Student mentors impact children

By NAOMI BERUMEN | Staff writer

The psychology department hosted ten eighth grade girls from Yellowstone Academy Nov. 12 to see the campus and experience college life. Their student mentors, who have been working with them since the beginning of the school year, accompanied them on the tour of the University.

Yellowstone Academy, a private school, educates children from pre-kindergarten to eighth grade.

Dr. Renata Nero, professor of psychology, said the school offers a nurturing and enriching environment for what is perhaps one of the poorest areas of Houston.

As a course requirement, psychology majors must decide between a field placement or working on a project. The undergraduate seniors who decide to go through the field placement, which is set up to help them find career options within their major, go through a round of interviews.

The principal and counselors from Yellowstone hire those they think possess the correct skills to mentor the eighth grade girls, and the field placement acts as an internship for University students.

The University started working with Yellowstone Academy last year, initially for graduate students. Undergraduate students were able to get involved in the University’s second year working with Yellowstone.

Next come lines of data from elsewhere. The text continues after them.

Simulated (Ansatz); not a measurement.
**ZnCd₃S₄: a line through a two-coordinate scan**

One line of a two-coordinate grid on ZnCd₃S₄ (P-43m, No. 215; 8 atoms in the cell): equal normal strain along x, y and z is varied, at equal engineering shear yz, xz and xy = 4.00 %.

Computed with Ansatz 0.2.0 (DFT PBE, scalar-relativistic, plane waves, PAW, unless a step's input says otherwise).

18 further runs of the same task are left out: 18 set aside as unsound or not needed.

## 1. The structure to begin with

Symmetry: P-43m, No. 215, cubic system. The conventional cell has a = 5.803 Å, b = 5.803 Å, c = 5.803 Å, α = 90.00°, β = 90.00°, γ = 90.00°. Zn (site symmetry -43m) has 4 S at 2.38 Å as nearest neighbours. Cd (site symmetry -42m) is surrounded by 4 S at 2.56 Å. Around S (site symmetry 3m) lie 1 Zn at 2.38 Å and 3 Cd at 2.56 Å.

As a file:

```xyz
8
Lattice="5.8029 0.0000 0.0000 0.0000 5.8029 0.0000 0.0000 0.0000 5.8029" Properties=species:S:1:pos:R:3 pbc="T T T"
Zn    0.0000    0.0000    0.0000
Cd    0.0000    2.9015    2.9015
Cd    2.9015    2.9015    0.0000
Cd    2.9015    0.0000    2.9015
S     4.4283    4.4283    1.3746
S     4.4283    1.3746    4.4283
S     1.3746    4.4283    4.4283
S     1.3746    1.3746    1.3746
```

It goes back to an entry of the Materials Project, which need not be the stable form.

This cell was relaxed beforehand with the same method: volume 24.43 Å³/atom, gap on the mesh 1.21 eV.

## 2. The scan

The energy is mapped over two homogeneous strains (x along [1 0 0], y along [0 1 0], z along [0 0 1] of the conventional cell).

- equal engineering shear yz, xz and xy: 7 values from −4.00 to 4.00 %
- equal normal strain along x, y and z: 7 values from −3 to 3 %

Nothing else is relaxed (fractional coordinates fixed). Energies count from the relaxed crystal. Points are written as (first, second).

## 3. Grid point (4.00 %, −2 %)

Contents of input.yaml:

Each student gets assigned an average of two eighth grade girls from Yellowstone and spends one-on-one time with them. Senior Chelsea Wood, one of the mentors, said she has been able to impact and influence the girls positively.

“They’ve grown academically and behaviorally,” Wood said. “Their conduct has improved, and it is visible in their work.”

She added that she not only has strengthened her relationship with the girls, but also gotten closer to her fellow mentors, which has been a rewarding experience.

The purpose of the mentors is to help the Yellowstone students complete their high school applications and prepare them for future education.

Nero said the main focus of bringing the girls to the University was for the girls to envision a life beyond where they currently stand academically and financially.

“We wanted them to be exposed to college life and stem the idea that they’ll be in college,” Nero said. “We have witnessed a change in their maturity and in their perspective of seeing themselves in college.”

The girls who attend Yellowstone Academy and work with mentors, like eighth grader Tajanae Sorrell, see the difference in themselves and strive to do better.

“It made me realize how much I had to change before I got to high school,” Sorrell said. “And beyond that, how much I have to offer.”

As intended from the program, eighth grader Brittany Scott, said the program has not only helped her academically, but also emotionally.

“The mentors really help us, and they are fun,” Scott said. “We can express our feelings and they take their time out for us.”

She added that she has realized she can do so much more than she thought she could, and it only takes effort and time to do it.

Wood said the program has been a positive experience. She plans to continue next year, to gain more experience and to further better herself and the girls at the Academy.